Re: [PATCH 2 of 4] ima: related Makefile compile order change and Readme

From: Reiner Sailer (sailer@private)
Date: Sun May 22 2005 - 16:59:55 PDT

Pavel Machek <pavel@private> wrote on 05/22/2005 03:37:17 PM:

> Hi!
> > +Limitations: IMA does not detect corruption of software once it is
> > +loaded into main memory. Instead, it indicates known vulnerabilities
> > +in such software (e.g., buffer overflow) by securely identifying the
> > +software at load-time. Only executable files (binaries, libraries,
> > +kernel modules) are measured by default. However, IMA offers a
> > +sysfs-interface that allows applications to instruct the kernel to
> > +measure files that they have opened.
> What is it good for, then? So I have to put my backdoor into script,
> not into an executable...

Scripts can be measured as well (from the user space).
For example, equipping the bash shell with 5-10 lines of code, bash 
initiates IMA measurements on scripts and files that are sourced into bash before 
they are "executed" by bash. This way, startup scripts and executed scripts can 
be logged as measurements and the measuremnt list will include them. 

> > +Some of our work shows that IMA is very useful to detect Rootkit
> > +exploits that totally take over the software of a Linux system but
> > +cannot hide themselves from contributing to the TPM aggregate and this
> > +will be detectable from a non-corrupted platform. While the corrupted
> > +system might not show the Rootkit, a remote party can securely
> > +identify known bad or unknown software having been loaded into the
> > +system.
> How does it work? It is corrupted software, not your TPM chip that is
> talking over network.... Do you sign the measurements inside TPM chip?
>                         Pavel

We sign the _integrity_value_ of the measurements inside the TPM.

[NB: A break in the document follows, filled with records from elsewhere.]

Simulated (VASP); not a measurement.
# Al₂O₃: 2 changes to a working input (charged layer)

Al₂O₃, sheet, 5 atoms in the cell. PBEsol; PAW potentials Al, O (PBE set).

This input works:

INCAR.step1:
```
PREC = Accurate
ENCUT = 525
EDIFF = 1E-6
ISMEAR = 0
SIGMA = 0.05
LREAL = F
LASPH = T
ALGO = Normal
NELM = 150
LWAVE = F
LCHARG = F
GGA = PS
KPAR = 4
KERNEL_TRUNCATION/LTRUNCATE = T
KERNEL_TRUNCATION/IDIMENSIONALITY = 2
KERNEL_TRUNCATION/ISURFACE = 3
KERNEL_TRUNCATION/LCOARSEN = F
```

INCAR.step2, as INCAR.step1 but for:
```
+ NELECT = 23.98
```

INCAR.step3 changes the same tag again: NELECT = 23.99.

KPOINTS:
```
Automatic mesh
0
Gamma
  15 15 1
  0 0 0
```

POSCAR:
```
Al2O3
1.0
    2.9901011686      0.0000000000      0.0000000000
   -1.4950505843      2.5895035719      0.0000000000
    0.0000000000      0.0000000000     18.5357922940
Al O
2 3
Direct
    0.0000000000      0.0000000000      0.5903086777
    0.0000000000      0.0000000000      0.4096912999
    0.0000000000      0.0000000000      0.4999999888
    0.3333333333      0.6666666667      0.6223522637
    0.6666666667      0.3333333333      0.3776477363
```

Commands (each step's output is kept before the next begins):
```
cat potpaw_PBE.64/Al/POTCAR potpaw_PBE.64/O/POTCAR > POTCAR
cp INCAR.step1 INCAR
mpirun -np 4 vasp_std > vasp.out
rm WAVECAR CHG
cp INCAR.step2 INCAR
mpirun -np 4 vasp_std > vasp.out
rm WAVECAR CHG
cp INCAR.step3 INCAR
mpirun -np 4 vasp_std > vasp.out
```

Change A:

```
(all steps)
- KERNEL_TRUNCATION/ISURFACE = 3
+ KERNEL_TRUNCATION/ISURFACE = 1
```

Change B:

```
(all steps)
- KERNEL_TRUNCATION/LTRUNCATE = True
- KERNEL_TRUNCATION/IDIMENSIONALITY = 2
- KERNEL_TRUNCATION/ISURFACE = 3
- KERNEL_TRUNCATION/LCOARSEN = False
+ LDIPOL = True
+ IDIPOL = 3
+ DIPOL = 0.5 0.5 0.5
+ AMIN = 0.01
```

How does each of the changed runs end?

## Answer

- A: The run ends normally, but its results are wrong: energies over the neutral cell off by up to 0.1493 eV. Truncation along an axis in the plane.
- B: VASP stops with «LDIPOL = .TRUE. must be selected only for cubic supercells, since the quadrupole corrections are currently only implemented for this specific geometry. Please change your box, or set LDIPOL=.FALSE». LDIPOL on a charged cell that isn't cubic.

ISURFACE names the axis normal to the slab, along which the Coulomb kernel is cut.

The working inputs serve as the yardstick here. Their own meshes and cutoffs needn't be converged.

TPMs offer signing of their so-called Platform Configuration 
Registers (PCR) inside the TPM (Quote). IMA uses one of these PCRs (kernel 
configuration option) to maintains an integrity value over the 
kernel-held measurement list. Whenever a new measurement is added, we 
also adjust the TPM PCR holding the integrity value (that's why we call 
it also a measurement aggregate).

You retrieve not only the measurement list from a system (kernel) but also 
a signature over the TPM PCR holding the integrity value. Nonces 
(random numbers) are used to protect against replay of old signed TPM PCR 
contents by the kernel. Since PCR is signed inside the TPM together with 
the nonce, corrupt system software can't cheat unnoticedly.

IMA implements the measurment hooks and maintains the measurement list 
and its integrity value in the TPM PCR. Services retrieving and evaluating 
measurement lists can be based on top of IMA.